Guys, I'm so sick of packing. Luckily, last night I ran out of boxes so I had a good excuse to sit on the sofa and watch Eternal Sunshine of the Spotless Mind for, and I am not kidding you, the third time this weekend. I don't know what it is about that movie, but I could watch it over and over and oh wait, I totally did that yesterday.

I don't really need that many more boxes. Maybe two. I can't really pack anything else anyway, because I kind of need to use the rest of the stuff I didn't pack yet. I had a minor setback yesterday, when Tamara led me to this site and I spent about two hours unpacking the boxes of books (all five of them, sorry in advance to the people helping me move) and inputting ISBN numbers into the Library Thing system (that is my list of books, well, most of them . . . one box was too heavy for me to carry from the living room to my bedroom so it'll have to wait . . . again, sorry in advance to the people helping me move). Anyway, I'm sorry, but that is awesome. Online library. AWESOME. Nerd alert. I'm just glad I'm not the only person who would shoot books directly into her veins if it were possible. I think the only things keeping me sane throughout the packing process are my short (ok, hour-long) breaks to read About a Boy. Ok, and then watch the movie because, you know . . . Hugh Grant . . . yum.

Friday, April 14, 2006

I feel God in this Chili's tonight

How much do I love Pam and Jim? So much so that I have had to talk myself out of buying this shirt every day for the past two weeks. Add this to the amount of time I spend talking myself out of buying every shirt on this website (especially this one . . . and this one . . . OK, and this one, too*) and I haven't had much time for anything else. I love t-shirts, especially when they say something funny, and if I had my choice I wouldn't wear much else. Besides, you know, pants and stuff.

Also, this shirt is still available, in case anyone is interested. Hee. If you get one you can look just like me. In the shirtular area, anyway.

Sorry I've been all MIA and not very interesting lately. I'm moving next weekend, a move that, thanks to my current apartment complex, is turning out to be a total pain in the ass because they won't let me stay like . . . twelve more hours. Thank you, assholes, and no I will NOT be recommending you to my friends. Bastards.

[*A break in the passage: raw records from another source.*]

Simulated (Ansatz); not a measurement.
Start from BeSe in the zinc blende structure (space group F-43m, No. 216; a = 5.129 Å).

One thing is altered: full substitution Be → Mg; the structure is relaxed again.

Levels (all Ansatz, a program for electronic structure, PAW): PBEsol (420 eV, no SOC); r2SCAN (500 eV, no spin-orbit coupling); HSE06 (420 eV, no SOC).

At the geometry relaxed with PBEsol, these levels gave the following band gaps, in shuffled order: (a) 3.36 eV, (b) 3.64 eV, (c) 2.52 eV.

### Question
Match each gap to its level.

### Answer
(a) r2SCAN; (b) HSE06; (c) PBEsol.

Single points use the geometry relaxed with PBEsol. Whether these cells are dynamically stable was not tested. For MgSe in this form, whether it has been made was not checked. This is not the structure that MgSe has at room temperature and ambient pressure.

I'm actually pretty proud of myself. See. I have this problem with leaving things til the last minute, a problem that does not get any better when I am reminded of it (DAD), but I think I've done pretty well so far. I spent the majority of the past two weeks going through all of the crap in my apartment and getting rid of a great deal of it AND I've started packing AND I have plenty of boxes AND I still have seven days (haha, can anyone else not say "7 days" without thinking of The Ring and then giggling? just me? ok, good) to finish packing and clean the apartment. I always hate that last day of living somewhere, when I inevitably discover that I have packed something I need, like my toothbrush or hairdryer or all of my underwear (true story).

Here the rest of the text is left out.